There is market speculation the two companies, which already have a close relationship, may ultimately merge into one .
The acquisition of 6,4% of the issued linked units in Acucap from Sanlam Investment Management for R50,5-million will increase Resilient's interest in Acucap to 16%. Since Resilient's directors also own a 4% stake in Acucap, Resilient's total interest in Acucap now rises to 20%.
A merger of the two would make sense, said analysts, because Acucap MD Paul Theodosiou and Resilient MD Des de Beer both have places on each other's boards.
Theodosiou has been a member of Resilient's board since it listed in December 2002, while De Beer has been a member of Acucap's board since its listing in March 2002. Acucap has a Cape Town-based portfolio while Resilient is rural and north-based.

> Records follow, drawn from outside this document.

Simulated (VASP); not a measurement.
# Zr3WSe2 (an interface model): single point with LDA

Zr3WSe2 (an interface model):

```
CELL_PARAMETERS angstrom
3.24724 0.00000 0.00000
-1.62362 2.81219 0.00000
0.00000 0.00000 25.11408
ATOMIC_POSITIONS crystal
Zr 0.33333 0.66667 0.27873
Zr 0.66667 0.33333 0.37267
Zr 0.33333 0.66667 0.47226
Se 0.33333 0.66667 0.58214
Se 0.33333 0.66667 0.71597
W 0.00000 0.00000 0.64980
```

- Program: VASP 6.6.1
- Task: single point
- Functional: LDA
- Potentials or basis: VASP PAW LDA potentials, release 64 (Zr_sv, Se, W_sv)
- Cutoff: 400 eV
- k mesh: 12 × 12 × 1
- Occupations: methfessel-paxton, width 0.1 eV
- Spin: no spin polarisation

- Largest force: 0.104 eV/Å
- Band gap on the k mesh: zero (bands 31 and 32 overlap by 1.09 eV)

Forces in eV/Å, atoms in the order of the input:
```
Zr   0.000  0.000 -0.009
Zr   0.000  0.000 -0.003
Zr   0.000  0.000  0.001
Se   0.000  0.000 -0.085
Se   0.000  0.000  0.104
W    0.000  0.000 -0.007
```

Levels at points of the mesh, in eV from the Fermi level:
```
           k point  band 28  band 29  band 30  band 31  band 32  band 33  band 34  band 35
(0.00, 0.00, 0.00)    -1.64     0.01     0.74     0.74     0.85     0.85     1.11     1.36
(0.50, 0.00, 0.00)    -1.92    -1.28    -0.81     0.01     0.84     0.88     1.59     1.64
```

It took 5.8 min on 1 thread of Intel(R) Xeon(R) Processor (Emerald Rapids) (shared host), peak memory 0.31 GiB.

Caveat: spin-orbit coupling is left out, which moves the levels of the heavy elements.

De Beer said yesterday the rationale behind the acquisition of the further stake in Acucap was to "formalise the already close relationship which exists between the two companies".
He would not be drawn on any speculation about a possible merger, saying he could not comment at this stage.
In terms of the Acucap deal, Resilient will acquire, with effect from Wednesday, 3,845,000 Acucap linked units.
The acquisition will be settled through the issue of 4,484,581 Resilient-linked units at R7,52 each, and the balance of R16,8-million will be paid in cash.
The acquisition of the additional interest in Acucap would raise Resilient's market capitalisation to just under R900-million and assets of just more than R1,1-billion.
If the two companies merged into one fund, it would have a market capitalisation of about R1,7-billion and assets worth more than R2-billion.
A larger entity would be attractive to institutional investors because its size would result in increased liquidity and tradability, said analysts.